Measuring Performance with Boomerang
Boomerang by the Exceptional Performance team at Yahoo! is a way of measuring site performance from a visitor’s point of view. It can measure roundtrip time, bandwidth and latency.
Roundtrip measurements are the total time it takes to initiate a resource request to the point at which it is completely available. This is implemented by using event handlers on window.onunload and window.onload. The unload handler takes the time in milliseconds and stores it in a cookie, with the URL of the page. The onload event then compares the current time to the one in the cookie, or attempts to use the Web Timing API.
Timers can be associated with the entire page load time, or each resource within it.
Measuring Bandwidth and Latency
Use git to download the code into a suitable location on your web server:
cd /var/www/my_site/
git clone http://github.com/yahoo/boomerang.git
Then create a test HTML page like this one: gist: 458518.
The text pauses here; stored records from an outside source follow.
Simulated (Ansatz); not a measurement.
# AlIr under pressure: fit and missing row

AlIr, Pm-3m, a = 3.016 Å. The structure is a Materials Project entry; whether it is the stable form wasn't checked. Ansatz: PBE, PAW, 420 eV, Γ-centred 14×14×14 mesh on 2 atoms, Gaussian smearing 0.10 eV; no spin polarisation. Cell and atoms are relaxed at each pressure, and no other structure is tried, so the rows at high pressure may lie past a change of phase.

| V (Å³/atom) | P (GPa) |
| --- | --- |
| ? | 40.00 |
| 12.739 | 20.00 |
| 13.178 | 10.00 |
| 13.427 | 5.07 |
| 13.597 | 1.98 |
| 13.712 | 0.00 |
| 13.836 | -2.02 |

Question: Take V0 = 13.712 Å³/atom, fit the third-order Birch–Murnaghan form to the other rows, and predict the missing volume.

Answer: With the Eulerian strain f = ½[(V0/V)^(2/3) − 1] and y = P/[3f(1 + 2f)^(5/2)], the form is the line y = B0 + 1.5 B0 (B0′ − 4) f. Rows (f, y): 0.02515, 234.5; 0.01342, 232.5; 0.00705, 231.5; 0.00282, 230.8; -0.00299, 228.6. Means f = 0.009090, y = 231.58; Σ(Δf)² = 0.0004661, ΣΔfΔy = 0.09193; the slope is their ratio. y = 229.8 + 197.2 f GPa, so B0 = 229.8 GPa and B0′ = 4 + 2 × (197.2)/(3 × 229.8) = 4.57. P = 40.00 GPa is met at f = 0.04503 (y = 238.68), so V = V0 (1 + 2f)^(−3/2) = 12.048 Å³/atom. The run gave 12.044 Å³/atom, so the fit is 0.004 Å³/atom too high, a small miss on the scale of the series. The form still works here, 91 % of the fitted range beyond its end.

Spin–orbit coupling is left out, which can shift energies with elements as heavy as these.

The important piece of code here is this:
BOOMR.init({
user_ip: '10.0.0.1'
});
On a production site, the base_url would probably be a full path to where you keep boomerang — perhaps you have a separate server for static files. The authors recommend setting the IP address using server-side scripts.
The BOOMR.subscribe('before_beacon', ...) code is used instead of a remote beacon to print bandwidth and latency statistics. It’ll take a few seconds to display the stats after loading the page.
Other Use Cases
The Boomerang documentation has a full set of use cases with code samples: Use cases for boomerang.
The API documentation is fairly easy to follow too.